ANDERSONVILLE

We had little time for thought before a round-shouldered, blustering little man upon a white horse rode the length of the train, and with many a curse and oath ordered us all out. During our exit from the close, cramped quarters we had occupied so long a fresh guard came, in the wildest confusion and unmilitary order, from the direction of the smoke, and after much blustering and more cursing we were formed into two lines, giving room for us to pass between, four deep. After some more swearing the officer on the white horse placed himself at the head of the column and ordered us to march. This was Wirz, our prison-keeper, and unhappily our first introduction to him was not our last. Upon reaching the inclosure we halted while a part of our number were formed into a detachment, and the remainder were ordered to be placed upon the rolls of the older detachments already in the pen.
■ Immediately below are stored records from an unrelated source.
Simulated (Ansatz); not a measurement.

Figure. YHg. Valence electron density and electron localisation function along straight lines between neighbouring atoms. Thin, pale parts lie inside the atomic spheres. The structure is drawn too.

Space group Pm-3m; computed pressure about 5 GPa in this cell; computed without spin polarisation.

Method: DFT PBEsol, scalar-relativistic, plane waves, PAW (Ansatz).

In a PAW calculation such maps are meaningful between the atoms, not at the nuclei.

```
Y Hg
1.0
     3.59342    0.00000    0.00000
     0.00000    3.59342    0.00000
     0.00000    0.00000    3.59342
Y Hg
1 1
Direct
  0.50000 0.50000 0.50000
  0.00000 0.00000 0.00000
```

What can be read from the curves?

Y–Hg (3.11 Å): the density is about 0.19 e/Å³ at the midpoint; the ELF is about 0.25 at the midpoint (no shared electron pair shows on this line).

I have hesitated thus far to pronounce the word Andersonville. We knew nothing, or had heard nothing, of the place, so we had not a moment's notice of the life we were about to enter upon. These many years after, the word "Andersonville" excites the same curiosity that it did before we entered upon the months of suffering that cannot be told. This, then, was Andersonville, or, as it was called by the guard, " Camp Sumpter." We entered it by a swinging door or gate, large, heavily ironed, and guarded.

As we passed within the doors were closed behind and heavily barred—closed upon me for five long months, and upon one-half our number for life. Our hearts sickened as we first looked upon the misery before our eyes. The attempt to picture our mental depression, as we took in, with one quick, swift glance, the condition of those who had entered before us, would be futile.

We joined inside the inclosure, thirteen thousand of our comrades in arms, but they were not to be recognized. They seemed a different race of the human family, and vastly more squalid than any I ever had seen or heard of—emaciated forms, half human and half spectral, black with filth and smoke, and swarming with vermin. As we were driven like sheep into the stockade they crowded about us, making inquiries faster than they could be answered.

I think we were the first detachment of fresh prisoners that had reached Andersonville for two or three months. Those that we met there were immigrants from Belle Isle, Libby, and Danville, and all of them prisoners of from three to sixteen months' experience.

For convenience in drawing rations and being counted each morning they had been divided into detachments of two hundred and seventy men each, and one of their own non-commissioned officers placed over each company. Each detachment was subdivided into sections of ninety men, with a non-commissioned officer over each, but we found the numbers of the detachments diminished fully one-third by deaths. I was placed in one of the old detachments, together with a number of my more intimate comrades—"Detachment 13, Squad 3."